Texas sheriff’s deputy accused of killing wheelchair-bound girlfriend, claiming it was suicide

DENTON, Texas — When Jay Allen Rotter called 911 last month, sobbing and cursing, he told a dispatcher his girlfriend had shot just herself while the couple was in an embrace inside their Texas home.

Denton police officials said this week that Rotter’s claims were a lie, his distress, an act. The Tarrant County Sheriff’s Office narcotics detective was charged Monday with murder and tampering with evidence in the death of Leslie Lynn Hartman.

Hartman, 46, was paralyzed from a car crash and used a wheelchair, according to the Fort Worth Star-Telegram. According to friends, she was an artist who created stained glass and jewelry.

“She didn’t let anything stop her from doing anything she wanted,” longtime friend Christie Wood told the newspaper. “We were shocked to hear that she passed away, and when we didn’t hear anything about how she passed away, we were confused.”

An arrest affidavit states that Rotter, 36, called 911 at 11:34 p.m. Aug. 26 to report Hartman had killed herself. In the call, he was “upset … at times, yelling and cursing at the 911 operator.”

Rotter told the dispatcher Hartman had shot herself about 90 seconds before the call. Denton patrol officers arrived at the home about six minutes later and found Hartman in a front bedroom, lying on the floor next to her wheelchair.

She was dead from a gunshot wound to the side of her head, the affidavit says. Bloodstains were found in the bathroom, living room and hallway, and Rotter had blood on his body and clothing.

According to the affidavit, Rotter sobbed on the 911 call but stopped crying when the dispatcher asked him questions.

“At one point during the 911 call, the male tells the operator he knows how this goes,” the affidavit says. “(Rotter) advised he was once a 911 operator and is now a cop, advising that he knows how this goes.”

At the Denton Police Department, Rotter told detectives Hartman had apparently retrieved his duty weapon without his knowledge. He said they were streaming the film “Arkansas” on a computer in the bedroom when they hugged.

That is when she shot herself, he claimed.

“Rotter advised after Hartman shot herself, (she) slumped over onto his lap,” the document alleges.

The deputy claimed he stood up and ran from the room to call 911.

During questioning, detectives asked Rotter if they could take his cellphone and download its data to look at messages between him and Hartman. Rotter refused.

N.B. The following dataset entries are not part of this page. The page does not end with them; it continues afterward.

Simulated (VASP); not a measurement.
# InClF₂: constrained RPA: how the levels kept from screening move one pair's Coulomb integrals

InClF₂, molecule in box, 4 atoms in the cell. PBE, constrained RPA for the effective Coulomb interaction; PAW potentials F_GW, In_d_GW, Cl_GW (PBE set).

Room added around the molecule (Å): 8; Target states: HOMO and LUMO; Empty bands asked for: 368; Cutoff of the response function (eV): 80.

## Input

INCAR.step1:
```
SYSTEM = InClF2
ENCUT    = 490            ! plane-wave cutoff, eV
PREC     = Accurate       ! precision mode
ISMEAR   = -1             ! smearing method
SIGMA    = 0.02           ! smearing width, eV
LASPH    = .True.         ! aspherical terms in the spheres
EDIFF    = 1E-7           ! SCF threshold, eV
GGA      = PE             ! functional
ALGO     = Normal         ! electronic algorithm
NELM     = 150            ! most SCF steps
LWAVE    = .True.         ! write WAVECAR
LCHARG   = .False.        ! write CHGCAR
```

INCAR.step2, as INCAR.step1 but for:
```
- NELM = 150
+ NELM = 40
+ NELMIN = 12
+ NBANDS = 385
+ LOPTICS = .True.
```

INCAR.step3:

“(Detective Rodney) Mooneyham later found while watching video footage from Rotter’s interview, Rotter removed his cellphone from his right front pocket as both detectives were walking out of the room,” the affidavit says. “Rotter is observed manipulating the phone, returning the phone back to the factory settings.”

When the detectives returned and told Rotter his phone was being seized as evidence, he willingly turned it over, the document says.

‘Just sent a 9 millie in this (expletive) hippie’

The investigation into the shooting of Hartman, described by police as an “eco-friendly nature lover” who sometimes used psychedelic drugs, almost immediately began pointing not toward suicide, but to murder.

Detectives obtained a search warrant for Hartman’s cellphone and found that she had been texting with a friend the night she died.

“In the messages, Hartman does not suggest that she is feeling depressed or suicidal,” the affidavit states. “Hartman does suggest that Rotter is in a ‘mood’ and would need to sort himself out tonight due to the fact Rotter is having trouble with the amount of drugs he (Rotter) is consuming.”

Hartman’s final text to her friend, sent around 11:12 p.m., talked about the unexpected rain and “how gorgeous it was,” the document says.

Read the arrest affidavit below.

Evidence uncovered by detectives indicated that Rotter fired his Glock pistol in the backyard of their home a half-hour before his 911 call. The investigators obtained video footage from a neighbor’s security camera, which recorded a loud noise, believed to be the gunshot that killed her, at 11:04 p.m.

That shot was a full 30 minutes prior to Rotter’s 911 call, and eight minutes before Hartman’s final text message, the affidavit says.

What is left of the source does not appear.